Let the Madness beginPublished 8:40am Tuesday, March 11, 2014
Legendary NC State basketball coach Everett Case perhaps summed-up the ACC tournament the best by once saying, “the tournament is a banquet and every game is a feast.”
Coach Case would be amazed to see how this “banquet” has grown with more seats at the main table. What began in 1953 as a seven-team conference has more than doubled in size with a current membership of 15 universities.
The 61st rendition of this annual post-season classic begins Wednesday, March 12 at one of the most hallowed sites in the history of this storied conference – the Greensboro Coliseum.

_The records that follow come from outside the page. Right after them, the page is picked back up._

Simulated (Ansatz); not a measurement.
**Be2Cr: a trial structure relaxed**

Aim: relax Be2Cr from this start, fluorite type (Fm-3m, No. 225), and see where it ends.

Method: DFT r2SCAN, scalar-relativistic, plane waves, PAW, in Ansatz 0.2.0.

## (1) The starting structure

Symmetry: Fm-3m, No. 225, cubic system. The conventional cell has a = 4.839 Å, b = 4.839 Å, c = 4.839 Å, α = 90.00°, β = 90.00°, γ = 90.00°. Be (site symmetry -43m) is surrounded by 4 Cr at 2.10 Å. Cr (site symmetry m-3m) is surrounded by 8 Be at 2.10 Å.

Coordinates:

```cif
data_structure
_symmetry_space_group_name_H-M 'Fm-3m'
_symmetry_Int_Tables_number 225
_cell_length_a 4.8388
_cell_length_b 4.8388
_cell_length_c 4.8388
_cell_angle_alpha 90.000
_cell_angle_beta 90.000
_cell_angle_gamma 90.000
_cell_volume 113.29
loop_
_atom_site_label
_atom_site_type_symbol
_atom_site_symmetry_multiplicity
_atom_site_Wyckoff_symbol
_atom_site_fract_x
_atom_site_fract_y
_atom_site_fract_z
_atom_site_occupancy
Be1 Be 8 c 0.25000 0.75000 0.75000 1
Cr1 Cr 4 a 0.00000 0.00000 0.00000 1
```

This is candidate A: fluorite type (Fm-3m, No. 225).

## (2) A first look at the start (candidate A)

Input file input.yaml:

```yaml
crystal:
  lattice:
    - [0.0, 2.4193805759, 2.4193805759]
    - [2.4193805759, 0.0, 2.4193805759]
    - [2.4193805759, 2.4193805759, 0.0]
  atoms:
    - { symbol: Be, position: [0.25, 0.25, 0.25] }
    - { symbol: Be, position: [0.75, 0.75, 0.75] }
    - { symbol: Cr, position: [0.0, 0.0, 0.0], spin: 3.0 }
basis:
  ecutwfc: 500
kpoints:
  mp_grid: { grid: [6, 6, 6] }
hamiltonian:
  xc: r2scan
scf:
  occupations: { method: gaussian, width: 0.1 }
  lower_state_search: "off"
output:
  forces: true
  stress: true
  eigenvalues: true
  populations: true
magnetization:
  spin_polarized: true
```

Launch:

For those of us who grew up here on Tobacco Road, life simply stopped when the ACC tourney was underway. We’d all find a way – schoolchildren and businessmen alike – to invent a reason to stay at home so we catch all the action on the radio or TV. Even if we grudgingly made our way to work or school, someone had a radio tuned into the tournament and updates made their way from classroom to classroom or around the office.
Now we can catch all the action on the tube, at home or, for those lucky enough to be under the employ of a kind boss, at work. We can either catch the game live on TV or via the Internet.
The old days of this tournament are what made college athletics fun to watch. We all came to expect the unexpected at the tournament. Case-in-point was the 1968 tourney. Powerful Duke (yes, they were even good back then) faced NC State. The Dookies had swept the ‘Pack during the regular season. However, crafty NCSU coach “Storming” Norman Sloan employed a stalling strategy. Over one stretch of the first half, NC State guard Bill Kretzer held the ball, without advancing it, for 14 minutes.
Duke led 4-2 at halftime, but the ‘Pack had a “huge” second half, rallying for 10 whole points to claim a 12-10 win.
In 1973, Wake Forest became the first low seed to knock off a highly regarded club when the ‘Deacs used a length-of-the-court pass and lay-up in the final seconds of regulation to forge a tie with UNC and then knocked-off the second-seeded ‘Heels, 54-52, in a first round game.
And what about the 1974 ACC tourney title game. Still, to this very day, that contest – NC State’s 103-100 overtime victory vs. Maryland – remains as the greatest college basketball game ever played. The Terps, crushed by the loss, refused a bid to play in the NIT. Meanwhile, the David Thompson led Wolfpack went on to win the 1974 National Championship.
For the record, the “Big Four” (Duke, NC State, UNC, Wake Forest) have combined to win 49 of the 60 ACC tournaments through the 2012-13 season. Duke (19), UNC (17), NC State (10) and Wake (4) have collected the most ACC titles.
While the “Big Four” success is well known, the last two tournament titles have been won by teams from the Sunshine State – Florida State (2012) and Miami (2013). Both beat UNC in the championship game.
The 2014 version of this storied tournament will make history as, for the first time, it includes a record 15 teams. That fact presents a unique format – three opening round games on Wednesday where the bottom six will square off (seeds 10-15). Those winners advance to play seeds 5-7 on Thursday, as well as the #8 vs. #9 matchup….the victor moving on to face top-seeded Virginia in Friday’s first quarterfinal game at 12 noon.
Virginia, #2 Syracuse, #3 Duke, and #4 UNC all gained “double byes” to automatically reach the quarterfinals, giving them an added advantage.
No matter the pecking order, the tournament is always full of surprises. There will be an upset or two, but I believe the eventual winner will come from among the top six seeds (and I say that with a heavy heart since my NC State team is seeded 7th).